Rice Plays Musical Chairs with Sharon Government

What did the US President’s national security adviser Condoleezza Rice really come to the Middle East for? To get the Abu Mazen-Dahlan team started on the war against Palestinian terror? Not a chance. They presented her with a list of demands a mile long when she met the duo in Jericho on Saturday, June 28. They also informed her that a partial, temporary, conditional truce was their limit. If that would not do, the Palestinians would turn to the international community for guarantees and a large buffer force to take over Washington’s role as go-between. What about the withdrawal of Israeli troops from the Gaza Strip and Bethlehem? That package was neatly tied up well in advance of the presidential adviser’s visit – as debkafile reported on June 16.

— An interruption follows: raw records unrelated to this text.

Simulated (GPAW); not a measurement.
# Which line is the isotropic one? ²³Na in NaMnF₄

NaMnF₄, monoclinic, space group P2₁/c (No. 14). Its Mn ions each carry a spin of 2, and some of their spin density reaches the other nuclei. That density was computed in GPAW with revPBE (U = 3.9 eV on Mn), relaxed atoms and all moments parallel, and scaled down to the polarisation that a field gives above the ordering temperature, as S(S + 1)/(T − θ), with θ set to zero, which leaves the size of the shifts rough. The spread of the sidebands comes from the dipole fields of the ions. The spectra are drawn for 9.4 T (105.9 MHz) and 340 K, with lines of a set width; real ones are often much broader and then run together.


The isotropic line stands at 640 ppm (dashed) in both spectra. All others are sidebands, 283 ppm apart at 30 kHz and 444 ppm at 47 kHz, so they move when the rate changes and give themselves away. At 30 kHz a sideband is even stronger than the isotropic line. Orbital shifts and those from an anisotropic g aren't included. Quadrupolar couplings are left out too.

debkafile‘s political sources have discovered that Rice had quite different fish to fry during her day in Israel – Sunday, June 29, namely the remaking of Ariel Sharon’s government.
Foreign minister Silvan Shalom was handed the first pink slip.
In a private conversation at the Aqaba summit on June 4, we are told of a remark Bush made to Sharon suggesting that, in keeping with Israel’s new relationship with the Palestinians and the onset of a new Middle East, it might be a good idea to rid his government of its right wing coalition partners and replace them with the more amenable opposition Labor party. The ministers he was referring to come from the pro-settlement National Religious Party and National Union: Effie Eytam, Yitzhak Levy, Zvi Handel, Benny Eylon and Avigdor Lieberman.
This sensitive chat had its corollary in Washington, taken forward a step at a time during subsequent trips the Israeli prime minister’s chef de bureau Dov Weisglass paid to the White House for settling the details of Israel’s troop pullback.
Weisglass was given to understand that the Bush administration while not necessarily a fan of Israel’s Labor party was keen to have Shimon Peres, Labor’s interim chairman and popular figure with the Palestinians as a peace negotiator, back at the helm of the foreign ministry. The reckoning in Washington is that a Sharon government made up of biddable Likud ministers, Labor and Change would quickly freeze the right-wingers out, including the few Likud ministers who would be uncomfortable with the new setup and its policies.
Without them, the Israeli government would be more amenable to the next stage of the Bush blueprint for an Israeli-Palestinian peace that will come up some time during the presidential election year of 2004. Then, an Israeli government will be needed in Jerusalem with a guaranteed ability to execute evacuations – not only of fringe outposts, but of thriving Jewish communities in the Gaza Strip and West Bank to make way for a Palestinian state. The White House does not want to risk this plan going awry.
Before leaving Jerusalem therefore, Rice met Shalom privately to broach a delicate request: Would he mind vacating his ministerial seat in favor of Peres? (Only a few months ago Shalom was moved sideways out of the finance ministry to make room for Binyamin Netanyahu). If he acceded, she said, he would be deemed in Washington to have made an invaluable contribution to a historic process and the future would hold rewards.
For obvious reasons, no hint of this maneuver was published. The only content officially leaked from the Rice luncheon meeting with Israel’s inner cabinet was the ministers’ solid resistance to her criticism of the security fence under construction along the Israel-West Bank border. She repeated the Palestinian prime minister Mahmoud Abbas’s complaint that the fence provided a pretext for grabbing West Bank land. Sharon rose to declare it was an essential device for protecting Israeli locations against terrorist incursions and there would be no compromise on the safety of Israeli citizens.
Change minister Avraham Poraz added: “If the Palestinians fail to prevent terrorist attacks, the fence will be there to hold them back.”
For the first time in military history, a defense line was thus called up to serve both as a red herring and a substitute for military action to eliminate terrorists. The Sharon government has clearly bowed to the Bush government’s demand to give up fighting terror. Under assault now is a poor substitute, the partially built static defense line that is no proof against continuing terrorist incursions.